Financial Aid Terms

Glossary of Terms

Academic Year

A period of time used to measure a unit of enrollment. Most often including the fall and spring terms. 

Aggregate Loan Limit

A limit on the total amount of subsidized and/or unsubsidized loans that you may borrow for your studies. If the total loan amount you receive over the course of your education reaches the aggregate loan limit, you are not eligible to receive additional loans. If you repay some of your loans to bring your outstanding loan debt below the aggregate loan limit, however, you could then borrow again, up to your remaining eligibility under the aggregate loan limit. 

Annual Loan Limit

The maximum federal student loan eligibility per academic year. These amounts vary by type of loan and grade level. Your school will tell you how much you are eligible to receive each academic year, and specific amounts can be found at studentaid.ed.gov.

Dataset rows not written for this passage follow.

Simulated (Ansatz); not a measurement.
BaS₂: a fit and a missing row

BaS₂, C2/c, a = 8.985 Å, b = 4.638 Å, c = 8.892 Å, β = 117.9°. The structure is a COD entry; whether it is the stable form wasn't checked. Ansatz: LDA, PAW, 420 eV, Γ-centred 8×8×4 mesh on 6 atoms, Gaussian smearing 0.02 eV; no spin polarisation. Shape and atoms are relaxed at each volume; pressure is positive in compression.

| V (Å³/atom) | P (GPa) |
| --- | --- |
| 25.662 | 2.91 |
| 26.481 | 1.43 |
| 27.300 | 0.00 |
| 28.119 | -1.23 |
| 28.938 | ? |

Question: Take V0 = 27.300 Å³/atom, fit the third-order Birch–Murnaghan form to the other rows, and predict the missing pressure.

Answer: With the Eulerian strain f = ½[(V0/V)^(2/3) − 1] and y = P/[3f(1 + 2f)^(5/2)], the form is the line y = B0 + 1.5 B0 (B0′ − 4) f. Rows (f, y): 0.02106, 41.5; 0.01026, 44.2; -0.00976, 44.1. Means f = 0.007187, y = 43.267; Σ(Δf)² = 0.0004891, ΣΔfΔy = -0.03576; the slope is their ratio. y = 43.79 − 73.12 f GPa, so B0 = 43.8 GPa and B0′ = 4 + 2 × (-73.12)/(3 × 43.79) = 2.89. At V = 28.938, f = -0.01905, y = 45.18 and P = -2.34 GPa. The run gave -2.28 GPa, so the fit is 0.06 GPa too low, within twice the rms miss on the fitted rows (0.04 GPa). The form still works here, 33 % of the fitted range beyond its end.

Capitalized Interest (Capitalization)

Unpaid interest that is added to the principal balance of a federal student loan. Future interest is charged on the increased principal balance, which may increase your monthly payment amount and the total amount you repay over the life of the federal student loan. 

Consolidation

The process of combining one or more loans into a single, new loan. 

Cost of Attendance (COA)

The total cost to attend school for the academic year, included actual charges (tuition, fees, room and board), as well as estimated additional costs (transportation, books and personal expenses).

Default

Failure to repay a loan according to the agreed-upon terms. For the Direct Loan program, your loan is typically in default if you fail to make a payment for 270 days. Your lender is required to report the default to at least one national credit bureau. 

Deferment

Allows you to temporarily stop making payments on your federal student loans. You are not charged interest on subsidized loans during deferment. Interest will continue to be charged on your unsubsidized loans and PLUS loans. Students enrolled at least half-time are eligible for in-school deferment. 

Direct Costs

Charges, including tuition and fees, that are set and billed by the university. For residential students, these also include room and board. 

Direct Subsidized Loan

A federal student loan for which, in some cases, a borrower is not responsible for paying the interest while in an in-school period, a grace period or a deferment period.

Direct Unsubsidized Loan

A federal student loan for which the borrower is fully responsible for paying the interest, regardless of the loan status. 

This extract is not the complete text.